Math 289A: Formalism of Schur-Horn Arrays

The right way to set up the classical limit theorems of probability theory is to start with a triangular array of real random variables

$\begin{matrix} X_{11} & {} & {} \\ X_{21} & X_{22} & {} \\ X_{31} & X_{32} & X_{33} \\ \vdots & \vdots & \vdots\end{matrix}.$

Your first exposure to the law of large numbers and central limit theorem likely involved a different setup, namely an infinite sequence

$X_1,X_2,X_3,\dots$

of iid random variables, whose partial sums

$S_N=X_1 + \dots + X_N$

are the main object of interest. There are some non-negligible advantages to the triangular array setup, for example the fact that the rows do not have to be defined on a common underlying probability space. The $N \to \infty$ behavior of the row sums

$S_N = X_{N1}+ \dots + X_{NN}$

is the topic of slightly more advanced and flexible versions of the central limit theorem. This result and other classical limit theorems apply to the situation when the random variables in each row of the triangular array are independent or nearly independent.

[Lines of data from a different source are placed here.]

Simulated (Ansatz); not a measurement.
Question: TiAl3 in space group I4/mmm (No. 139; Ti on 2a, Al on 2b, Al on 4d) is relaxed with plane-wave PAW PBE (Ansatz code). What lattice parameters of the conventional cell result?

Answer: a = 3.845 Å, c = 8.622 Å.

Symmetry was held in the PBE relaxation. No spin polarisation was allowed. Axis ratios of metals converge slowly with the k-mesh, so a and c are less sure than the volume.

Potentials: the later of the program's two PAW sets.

We are interested in triangular arrays of random variables as above which arise from an underlying deterministic data set

$\begin{matrix} B_{11} & {} & {} \\ B_{21} & B_{22} & {} \\ B_{31} & B_{32} & B_{33} \\ \vdots & \vdots & \vdots\end{matrix}.$

The triangular array of random variables associated to this data has rows defined by

$\begin{bmatrix} X_{N1} \\ \vdots \\ X_{NN} \end{bmatrix} = \begin{bmatrix} {} & \vdots & {}\\ \dots & |U_{ij}|^2 & \dots \\ {} & \vdots & {}\end{bmatrix}\begin{bmatrix} B_{N1} \\ \vdots \\ B_{NN} \end{bmatrix}$

where $U_N=[U_{ij}]$ is a uniformly random unitary matrix of rank $N.$ Thus, the random vector $(X_{N1},\dots,X_{NN})$ is a random linear transformation of the deterministic data $(B_{N1},\dots,B_{NN}).$ Because the entries of $U_N$ are highly correlated (rows are orthonormal, columns are orthonormal) the random variables $X_{N1},\dots,X_{NN}$ are far from independent. They are, however, exchangeable.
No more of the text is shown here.